Tuesday, September 3, 2019

Barber-ism


I have a far less pileous pate than I once did, but what hair there is still needs to be cut once a month or so. Well, strictly speaking it doesn’t need to be cut, but I don’t like the bedraggled look that otherwise ensues; I’m not enough of an old hippie to pull off the look successfully. I just look unkempt – and for some reason older and grayer. I still go to a traditional barbershop (not a stylist) in nearby Morristown that charges $15. I’ve been going there for decades: long enough to see three generations of clippers. It is a pleasant enough experience.

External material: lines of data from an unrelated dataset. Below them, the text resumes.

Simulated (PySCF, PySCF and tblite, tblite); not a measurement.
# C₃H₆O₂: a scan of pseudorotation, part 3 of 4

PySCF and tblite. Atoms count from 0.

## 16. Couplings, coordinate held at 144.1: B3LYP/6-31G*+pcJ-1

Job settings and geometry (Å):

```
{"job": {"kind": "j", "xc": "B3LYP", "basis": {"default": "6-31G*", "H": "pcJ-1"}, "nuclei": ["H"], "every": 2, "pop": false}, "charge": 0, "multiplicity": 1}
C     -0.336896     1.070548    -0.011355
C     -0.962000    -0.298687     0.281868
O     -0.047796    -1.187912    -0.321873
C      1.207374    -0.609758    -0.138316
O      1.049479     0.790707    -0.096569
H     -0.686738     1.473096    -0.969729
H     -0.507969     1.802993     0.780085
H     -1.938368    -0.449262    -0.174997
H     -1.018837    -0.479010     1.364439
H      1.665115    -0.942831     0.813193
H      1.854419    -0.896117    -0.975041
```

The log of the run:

Not so when I was little. As a kid I hated getting haircuts. I don’t know why. I didn’t mind the result. Short hair was fine by me. (At age 6 I cut my own hair with scissors but made such a wreck of it that I needed a buzz cut to hide the damage.) There was just something about the barbershop process I didn’t like. Freud had an opinion that a dislike of haircuts stems from them being symbolic of cutting something else. Knowing Freud, you can guess what, but I’m quite certain that notion never crossed my mind as a child. By the time I was old enough to understand what Freud was talking about, the haircuts no longer bothered me. I didn’t really change my style of haircut dramatically over the years even though I was in high school in the late 60s when long hair on men became a social statement. I didn’t fully embrace either the style or the statement, so my hair was never longer than in the 1974 pic below (with my sister in San Francisco) and (except for that buzz cut incident) never shorter than it is now. In 1974, by the way, that length was pretty conservative, as was the lapel width, which looks excessive today. Most of my friends in the 60s and 70s (except in prep school, which had codes) were considerably shaggier.
 
1962                   1974                              2019


Upper middle class hippies largely gave up long hair when construction workers and other working class young men started wearing ponytails in the mid-70s. Author Tom Wolfe had predicted this and wasn’t above patting himself on the back for getting it right. Some genuine hippies stuck with it, of course. In his book The Baby Boom: How It Got That Way (And It Wasn't My Fault) (And I'll Never Do It Again) P.J. O’Rourke apologizes to subsequent generations for having “used up all the weird” in hair and clothes, thereby forcing them to rebel in more painful ways such as piercings and extensive tattoos. The current crop of Millennials and iGens (aka Gen Z) demonstrates he was wrong about that. Some of them sport hairstyles that would have startled folks at Woodstock in 1969. The hipster thing of ironically retro facial hair is also very non-60s/70s.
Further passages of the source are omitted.